While I'm writing code, I have to constantly remind of scope. The scope of my variables, the scope of my functions, and the scope of my ideas.

The scope of my variables and functions can be easy to fix. If my program isn't working as I expect, I follow steps to debug that issue. The scope of my ideas can be a much bigger problem to tackle.

When creating a project, an assignment or for fun, I dream big. Nothing wrong with that. Building a program with lots of functionality and cool features is a noble goal for any programmer.

My process starts with the baseline idea: What do I want to build? What purpose will it serve? In my case, I decided on a basketball league stat tracking app.

My next step is to establish how I want my program to perform: How will it display information? What type of information will be displayed? How will my website look? What will my backend look like? How do my models interact? Can my program take user input? How will I gather that input? Are there any validations for that input?

This step is usually where scoping, and my dream big mentality, become a problem. The programmatic way to deal with this is to abstract that step into much smaller steps, such as wire framing, establishing models and associations and finally moving onto user-facing side of the app.

As a total newbie, that is not what happened the first time I sat down and plotted out my app. Eventually I got an idea of what I wanted to do and how I was going to do it.

I started with the database, and some seed data. I set up games and seasons, but I skipped over an important piece: player data and team data. A game can't have statistics if I player doesn't exist to score some points.
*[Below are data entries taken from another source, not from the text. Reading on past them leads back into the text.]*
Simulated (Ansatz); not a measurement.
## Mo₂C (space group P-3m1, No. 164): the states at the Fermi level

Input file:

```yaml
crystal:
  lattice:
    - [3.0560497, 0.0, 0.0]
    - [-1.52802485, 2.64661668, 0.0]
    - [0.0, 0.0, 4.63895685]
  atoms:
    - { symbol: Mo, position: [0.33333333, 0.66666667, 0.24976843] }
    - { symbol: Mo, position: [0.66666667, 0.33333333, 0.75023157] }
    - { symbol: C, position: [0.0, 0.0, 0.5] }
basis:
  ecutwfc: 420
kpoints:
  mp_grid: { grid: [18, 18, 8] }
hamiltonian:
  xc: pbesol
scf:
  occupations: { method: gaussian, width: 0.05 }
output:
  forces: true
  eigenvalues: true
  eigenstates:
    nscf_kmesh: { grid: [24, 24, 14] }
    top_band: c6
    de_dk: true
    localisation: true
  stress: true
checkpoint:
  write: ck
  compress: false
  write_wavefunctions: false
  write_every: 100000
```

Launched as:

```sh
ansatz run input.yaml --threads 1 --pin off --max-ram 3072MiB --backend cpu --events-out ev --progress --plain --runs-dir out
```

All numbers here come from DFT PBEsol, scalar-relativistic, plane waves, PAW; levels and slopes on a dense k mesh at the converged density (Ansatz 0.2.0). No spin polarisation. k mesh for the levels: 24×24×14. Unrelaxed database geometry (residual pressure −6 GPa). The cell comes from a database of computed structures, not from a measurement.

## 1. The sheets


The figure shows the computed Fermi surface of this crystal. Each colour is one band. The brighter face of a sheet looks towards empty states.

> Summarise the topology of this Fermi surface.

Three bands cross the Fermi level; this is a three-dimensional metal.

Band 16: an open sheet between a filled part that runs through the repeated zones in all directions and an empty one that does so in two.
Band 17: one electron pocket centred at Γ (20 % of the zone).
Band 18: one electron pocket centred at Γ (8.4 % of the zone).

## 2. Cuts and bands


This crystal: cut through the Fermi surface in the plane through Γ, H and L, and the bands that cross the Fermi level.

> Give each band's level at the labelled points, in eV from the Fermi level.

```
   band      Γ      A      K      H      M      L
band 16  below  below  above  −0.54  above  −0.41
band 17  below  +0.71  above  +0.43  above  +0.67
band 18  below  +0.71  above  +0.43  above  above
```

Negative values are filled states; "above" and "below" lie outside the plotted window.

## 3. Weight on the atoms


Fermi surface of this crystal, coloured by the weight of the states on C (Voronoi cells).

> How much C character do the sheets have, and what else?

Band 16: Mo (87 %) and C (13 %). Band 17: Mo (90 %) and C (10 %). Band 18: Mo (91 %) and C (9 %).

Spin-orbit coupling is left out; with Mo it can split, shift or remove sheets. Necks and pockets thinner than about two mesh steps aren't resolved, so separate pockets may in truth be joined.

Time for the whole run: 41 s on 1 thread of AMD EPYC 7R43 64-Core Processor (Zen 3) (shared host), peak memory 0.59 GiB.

Once I got my faulty seeds set up I moved right into adding functionality, like displaying the information about the game. My program was not working as I expected it to, and I began to second guess my whole idea. The functionality I was adding relied on foundational work I hadn't laid out yet. I recognized that if I was going to add really cool features to my program having a working program as the foundation was the key.

I spent too much trying to figure out what was going on before realizing that I should focus on the smaller pieces of a program that serve as building blocks, before tackling the "cool and exciting" part of a program.

If I could go back in time, I would tell myself to create an ordered list of things I needed to do. The list of cool features would be at the end, and the necessary but not as exciting bits would be at the beginning.